Life for the young Aboriginal narrator of this novel is tough – during the day he has to deal with bullies at school, and during the night he is fearful of the Hairyman spirit who creeps into his home. One day a Girragundji appears on his windowsill and teaches him how to be brave. This book offers so many opportunities for students to explore and ask questions about different aspects of Aboriginal culture, for example, discussions could be had around the narrator’s use of Aborignal English, and the legend of the Hairyman could lead to further research on Aboriginal myths and stories.
David Unaipon’s collection of Aboriginal stories is a work of historical and literary importance. Though it was written by the extraordinary Unaipon – inventor, scientist, activist and Australia’s first Aboriginal author – it was originally published in 1930 under the name of a white man. Unaipon finally received recognition when the book was restored and republished under his name in 2001. Particularly fascinating is the way Unaipon used the language and structure of classical and biblical texts to write about Aboriginal myths and customs, suggesting Indigenous stories should be valued as part of that same literary canon.
Kirra Somerville, descended from the Martu people of the Western Desert in Western Australia, wrote The Lizard Gang when she was, incredibly, only nine years old. Four lizards, Boo, Zoro, Eliza and Zed, who live in the Australian bush are constantly trying to outdo each other until one day they must come together as a team to overcome a flood. The unit of work for this picture book encourages students to practise their own creativity by creating characters and plotting stories. Paired with beautiful illustrations by Grace Fielding, this is a wonderful story about bravery, teamwork and friendship.

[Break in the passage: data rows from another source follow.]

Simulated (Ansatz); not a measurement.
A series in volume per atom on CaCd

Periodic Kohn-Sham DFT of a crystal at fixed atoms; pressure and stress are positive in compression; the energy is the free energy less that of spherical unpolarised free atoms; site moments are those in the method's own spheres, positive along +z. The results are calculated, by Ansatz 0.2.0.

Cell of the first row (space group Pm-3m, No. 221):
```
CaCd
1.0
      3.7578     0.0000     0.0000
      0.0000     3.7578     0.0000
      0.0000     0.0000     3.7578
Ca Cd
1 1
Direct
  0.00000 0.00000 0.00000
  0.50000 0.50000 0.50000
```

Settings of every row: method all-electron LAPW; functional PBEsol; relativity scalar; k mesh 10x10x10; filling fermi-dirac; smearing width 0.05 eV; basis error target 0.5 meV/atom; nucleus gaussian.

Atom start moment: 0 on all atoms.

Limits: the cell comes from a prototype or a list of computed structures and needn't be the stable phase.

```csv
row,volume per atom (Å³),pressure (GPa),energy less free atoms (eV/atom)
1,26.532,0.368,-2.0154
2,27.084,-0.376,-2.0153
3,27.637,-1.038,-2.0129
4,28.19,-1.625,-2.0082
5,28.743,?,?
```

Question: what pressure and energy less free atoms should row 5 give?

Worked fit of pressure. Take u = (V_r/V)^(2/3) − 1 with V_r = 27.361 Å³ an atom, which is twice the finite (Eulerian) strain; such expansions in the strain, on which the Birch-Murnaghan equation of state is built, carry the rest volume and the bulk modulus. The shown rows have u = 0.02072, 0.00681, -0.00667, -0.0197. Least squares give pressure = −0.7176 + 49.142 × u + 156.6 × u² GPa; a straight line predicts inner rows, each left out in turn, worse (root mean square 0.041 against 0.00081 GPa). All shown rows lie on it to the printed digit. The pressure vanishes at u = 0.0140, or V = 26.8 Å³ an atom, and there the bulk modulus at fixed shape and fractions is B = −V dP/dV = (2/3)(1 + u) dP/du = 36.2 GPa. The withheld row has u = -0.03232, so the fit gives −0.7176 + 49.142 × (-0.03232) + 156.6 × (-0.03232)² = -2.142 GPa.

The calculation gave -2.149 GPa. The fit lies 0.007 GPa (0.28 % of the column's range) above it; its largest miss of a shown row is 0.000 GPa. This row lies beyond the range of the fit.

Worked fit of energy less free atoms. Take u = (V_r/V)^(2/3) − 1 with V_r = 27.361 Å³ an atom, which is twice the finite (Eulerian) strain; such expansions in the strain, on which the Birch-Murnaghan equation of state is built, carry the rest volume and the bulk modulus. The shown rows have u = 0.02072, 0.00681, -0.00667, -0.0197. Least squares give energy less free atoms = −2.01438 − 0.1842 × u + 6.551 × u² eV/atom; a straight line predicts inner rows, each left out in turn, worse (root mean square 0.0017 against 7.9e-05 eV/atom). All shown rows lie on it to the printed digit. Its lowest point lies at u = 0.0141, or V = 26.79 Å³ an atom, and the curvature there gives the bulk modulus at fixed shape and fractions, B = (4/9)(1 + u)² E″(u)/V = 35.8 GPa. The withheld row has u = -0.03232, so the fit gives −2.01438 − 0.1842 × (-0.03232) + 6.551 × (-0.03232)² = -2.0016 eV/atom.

No Sugar is the first part in the First Born trilogy and is considered to be Jack Davis’ most celebrated play. Set in 1929 in Western Australia, it is about a Nyoongah family forced to leave their home and move to a Native Settlement. While it is a depiction of the systemic racism and marginalisation faced by Aboriginal people, it is also a story about resilience and survivial told using humour. Bernadette Brennan has written a brilliantly engaging and insightful essay about considerations of performance and context, useful for students studying the play.